Happy Shirts: Cultured Clothing with Humor

Monku, monku, monku.

For many Japanese Americans, a polite translation of this phrase (“Complain, complain, complain!”) is unnecessary. Used among friends and family, the utterance often brings a sly smile over a shared sentiment.

But used on a T-shirt, it’s a humorous symbol of ethnic pride—something that artist/designer Richard Hattori has learned means a lot.

“Japanese tees gained a lot of their popularity shortly after the ethnic pride movement of the ’60s,” says Hattori, owner of the Happy Shirts company. &ldquop;Tees are a great medium because they can communicate so much to so many simply by being worn.”

“Happy Shirts is an offshoot of my company, Tee Bags, which I created from the need for Japanese pride,” Hattori says. Hattori, who was educated at the prestigious Art Center College of Design in Pasadena, California, worked as art director at the Los Angeles County Museum of Art (LACMA) and has also served as a graphic designer for American Marketing Works.

But while he has worked professionally in a variety of settings and styles, the creative spirit behind Happy Shirts has very personal origins.

“A lot of my inspiration comes out of my ethnic history: internment camp, my grandparents, and my traditional Japanese upbringing,” says Hattori.

“I first became acquainted with the Japanese American National Museum when the barracks from Heart Mountain were transported and rebuilt for an exhibition,” Hattori recalls, adding that he’s found it interesting to observe the range of opinions from customers who have purchased his shirts from places such as the Museum’s store.

“Everyone has different reactions to my shirts: some love them and others are indifferent,” he says. “I get so much gratification when I hear people laughing and enjoying them.”

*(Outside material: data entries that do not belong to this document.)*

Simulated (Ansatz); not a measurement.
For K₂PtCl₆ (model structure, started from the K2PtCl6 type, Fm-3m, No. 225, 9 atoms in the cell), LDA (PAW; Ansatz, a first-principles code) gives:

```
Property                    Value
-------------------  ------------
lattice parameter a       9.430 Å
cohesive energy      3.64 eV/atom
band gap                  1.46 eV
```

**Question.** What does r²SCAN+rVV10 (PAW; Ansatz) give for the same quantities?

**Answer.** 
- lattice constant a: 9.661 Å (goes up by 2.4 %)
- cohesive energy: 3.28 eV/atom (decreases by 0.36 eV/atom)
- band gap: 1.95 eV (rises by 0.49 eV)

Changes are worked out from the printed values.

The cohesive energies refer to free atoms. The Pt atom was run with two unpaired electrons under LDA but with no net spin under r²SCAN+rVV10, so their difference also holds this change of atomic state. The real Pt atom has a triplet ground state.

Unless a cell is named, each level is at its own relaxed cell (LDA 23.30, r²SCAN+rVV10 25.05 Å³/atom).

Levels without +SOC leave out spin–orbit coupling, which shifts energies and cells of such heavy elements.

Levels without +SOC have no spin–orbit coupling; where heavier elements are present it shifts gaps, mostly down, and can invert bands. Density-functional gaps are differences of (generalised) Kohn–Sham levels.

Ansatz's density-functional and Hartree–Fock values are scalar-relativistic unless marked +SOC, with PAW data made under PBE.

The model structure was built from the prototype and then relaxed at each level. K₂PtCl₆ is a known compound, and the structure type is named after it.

“I am glad to see society becoming more of a melting pot,” says Hattori. “Although we may be losing a lot of our national pride, this new blending will also bring new beginnings — and the clothing industry is constantly changing in response to changes in society.”

And in Hattori’s view, those changes are exciting—and the simple act of bringing different cultural messages together with clothing is empowering.

“I am pretty lucky to have found a vision and a gratifying way to express it.”